OECD rejects EU industry’s carbon leakage arguments

Tough climate rules have little impact on export competitiveness, find economists, so industry carve-outs are not justified

European steel works are under threat, but retraining not carbon freebies are the answer, say OECD economists (Pic: Pixabay)

European steel works are under threat, but carbon freebies are not the answer, say OECD economists (Pic: Pixabay)

By Megan Darby

EU steel and chemical industries lobby for carve-outs from the bloc’s environmental rules. Without special treatment, they say jobs will be lost to overseas pollution havens.

A report from the OECD club of rich countries published on Thursday rubbishes that argument.

Its analysis found differences in the strength of green policies made very little difference to trade between rich and emerging economies. Other factors like trade tariffs and market size were far more significant.

“There may be reasons for being concerned about competitiveness in Europe, but environmental stringency isn’t one of them,” said OECD chief economist Catherine Mann at a media briefing in London.

While the research showed some carbon-intensive sectors like steel were put at a slight disadvantage, this was balanced out by growth in cleaner industries.

Report: EU steel lobby seeks protection from China ‘carbon dumping’

Mann contended it was better to retrain workers affected by plant closures than bend environmental rules to keep them open.

“It is very clear who the losers are,” she said. “That is where you need to have complementary labour market policies.”

As governments around the world put last December’s Paris climate agreement into practice, they should be seeking competitive advantage in low carbon innovations – “the market of the future”.

It is pertinent to debate raging in Brussels over the future of its flagship climate policy, the emissions trading system.
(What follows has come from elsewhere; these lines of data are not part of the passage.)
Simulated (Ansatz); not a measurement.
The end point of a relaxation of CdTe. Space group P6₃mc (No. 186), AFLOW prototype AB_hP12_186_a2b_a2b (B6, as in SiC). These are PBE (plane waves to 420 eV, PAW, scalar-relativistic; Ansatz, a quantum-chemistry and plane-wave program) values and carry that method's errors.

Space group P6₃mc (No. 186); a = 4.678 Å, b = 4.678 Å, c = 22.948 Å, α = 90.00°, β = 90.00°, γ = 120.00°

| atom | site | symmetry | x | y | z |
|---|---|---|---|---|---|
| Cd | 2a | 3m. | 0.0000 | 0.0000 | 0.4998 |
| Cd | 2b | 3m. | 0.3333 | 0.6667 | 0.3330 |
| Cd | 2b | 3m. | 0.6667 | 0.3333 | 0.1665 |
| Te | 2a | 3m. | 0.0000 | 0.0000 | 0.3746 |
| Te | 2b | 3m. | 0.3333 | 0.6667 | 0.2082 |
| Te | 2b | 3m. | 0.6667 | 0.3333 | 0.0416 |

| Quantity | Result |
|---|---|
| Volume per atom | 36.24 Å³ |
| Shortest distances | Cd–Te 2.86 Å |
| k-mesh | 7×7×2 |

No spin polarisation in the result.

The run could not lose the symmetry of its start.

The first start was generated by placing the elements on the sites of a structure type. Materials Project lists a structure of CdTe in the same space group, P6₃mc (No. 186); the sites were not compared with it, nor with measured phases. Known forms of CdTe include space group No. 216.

Environmentalists want radical reforms to boost the carbon price, currently languishing at €5 a tonne, and spur clean investment.

Heavy industries, on the other hand, are seeking exemptions from these costs, to prevent “carbon leakage” – a flight of polluting plant abroad.

Tomasz Kozluk, lead author of the report, said: “When you set these policies that exempt [certain sectors], you also reduce the incentive to innovate and become cleaner… you should think really seriously when you are giving out these kind of benefits.”